Memory Management¶

Cassandra uses multiple memory regions: JVM heap, off-heap native memory, and OS page cache. Understanding how Cassandra allocates memory across these regions is essential for capacity planning and performance tuning.

For JVM configuration and garbage collection tuning, see JVM.

Memory Architecture¶

Heap Components¶

The JVM heap holds Cassandra's managed data structures. These are subject to garbage collection.

Component	Description	Configuration
Memtables	In-memory write buffer per table	`memtable_heap_space_in_mb`
Key Cache	Maps partition keys to SSTable offsets	`key_cache_size_in_mb`
Row Cache	Caches entire rows (use sparingly)	`row_cache_size_in_mb`
Partition Summary	Sampled index (pre-4.0 only)	`min_index_interval`

Memtables¶

Memtables buffer writes before flushing to SSTables. Each table has one active memtable.

# cassandra.yaml

# Total heap space for memtables across all tables
memtable_heap_space_in_mb: 4096

# Flush threshold (fraction of memtable space)
memtable_cleanup_threshold: 0.11

Memtable Sizing

Larger memtables reduce flush frequency but increase memory pressure. For write-heavy workloads, consider off-heap memtables.

Key Cache¶

The key cache stores partition key to SSTable offset mappings, eliminating partition index lookups for frequently accessed partitions.

# cassandra.yaml

# Key cache size (default: min of 5% heap or 100MB)
key_cache_size_in_mb: 100

# Save interval (0 disables saving)
key_cache_save_period: 14400

# Keys to save (empty = all)
key_cache_keys_to_save:

Row Cache¶

The row cache stores entire rows. It can dramatically improve read performance for frequently accessed rows but consumes significant heap space and can cause GC pressure.

# cassandra.yaml

# Disabled by default (0)
row_cache_size_in_mb: 0

# Save interval
row_cache_save_period: 0

Row Cache Caution

Row cache is disabled by default for good reason. Enable only for specific tables with read-heavy, rarely-updated data. Consider the key cache or OS page cache first.

Off-Heap Memory¶

Off-heap memory is native memory allocated outside the JVM heap. It is not subject to garbage collection, eliminating GC pauses for these structures.
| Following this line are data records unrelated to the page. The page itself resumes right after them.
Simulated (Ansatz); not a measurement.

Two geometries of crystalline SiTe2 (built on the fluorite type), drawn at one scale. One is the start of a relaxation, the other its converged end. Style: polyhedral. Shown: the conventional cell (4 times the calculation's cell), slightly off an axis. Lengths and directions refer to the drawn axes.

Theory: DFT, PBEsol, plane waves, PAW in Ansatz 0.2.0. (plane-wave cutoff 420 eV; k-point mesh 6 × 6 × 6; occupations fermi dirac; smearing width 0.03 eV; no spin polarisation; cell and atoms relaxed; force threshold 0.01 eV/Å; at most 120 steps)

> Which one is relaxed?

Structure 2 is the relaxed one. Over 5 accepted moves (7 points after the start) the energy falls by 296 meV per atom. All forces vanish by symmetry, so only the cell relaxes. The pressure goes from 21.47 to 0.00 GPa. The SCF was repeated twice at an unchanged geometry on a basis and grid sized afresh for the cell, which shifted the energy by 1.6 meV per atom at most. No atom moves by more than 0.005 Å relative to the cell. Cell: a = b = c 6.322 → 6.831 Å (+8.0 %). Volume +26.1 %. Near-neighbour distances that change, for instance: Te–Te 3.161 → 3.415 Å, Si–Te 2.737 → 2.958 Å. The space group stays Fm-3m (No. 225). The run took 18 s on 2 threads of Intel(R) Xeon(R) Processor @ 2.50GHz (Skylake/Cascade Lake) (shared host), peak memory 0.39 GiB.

Why Off-Heap Memory Matters for Databases¶

Garbage collection is the primary source of latency variability in Java applications. For databases like Cassandra, GC pauses directly translate to:

Query latency spikes: A 500ms GC pause means 500ms added to every in-flight query
Coordinator timeouts: Other nodes may mark a pausing node as unresponsive
Cluster instability: Gossip failures during long pauses can trigger unnecessary node replacements

The fundamental problem is that GC pause duration scales with heap size and object count. A database handling millions of partitions with gigabytes of cached data will have longer GC pauses than a simple web application.

Off-heap memory solves this by removing large, long-lived data structures from GC's responsibility entirely. The GC only sees a small pointer to the off-heap region, not the gigabytes of data stored there.

What is Off-Heap Memory?¶

The JVM manages two distinct memory regions:

Heap memory: Managed by the garbage collector. Objects are allocated here by default. When objects are no longer referenced, the GC reclaims the memory during collection cycles, which can cause application pauses.
Off-heap (native) memory: Allocated directly from the operating system, bypassing the JVM's garbage collector. The application is responsible for explicitly allocating and freeing this memory. No GC pauses occur for off-heap allocations.

How Java Accesses Off-Heap Memory¶

Java provides several mechanisms for allocating and accessing memory outside the heap:

1. Direct ByteBuffers (ByteBuffer.allocateDirect())

The standard Java API for off-heap memory allocation. Direct buffers allocate memory outside the heap and are commonly used for I/O operations.

// Allocate 1MB of off-heap memory
ByteBuffer buffer = ByteBuffer.allocateDirect(1024 * 1024);

// Write data
buffer.putInt(42);
buffer.putLong(System.currentTimeMillis());

// Read data
buffer.flip();
int value = buffer.getInt();

Memory is allocated via malloc() in native code
Buffer object on heap tracks the native memory address
Memory is freed when the ByteBuffer is garbage collected (via a Cleaner)
Can also be explicitly freed in Java 9+ via sun.misc.Unsafe or the Foreign Memory API

2. sun.misc.Unsafe (Internal API)

Provides low-level, direct memory access with no bounds checking. Used by high-performance libraries including Cassandra.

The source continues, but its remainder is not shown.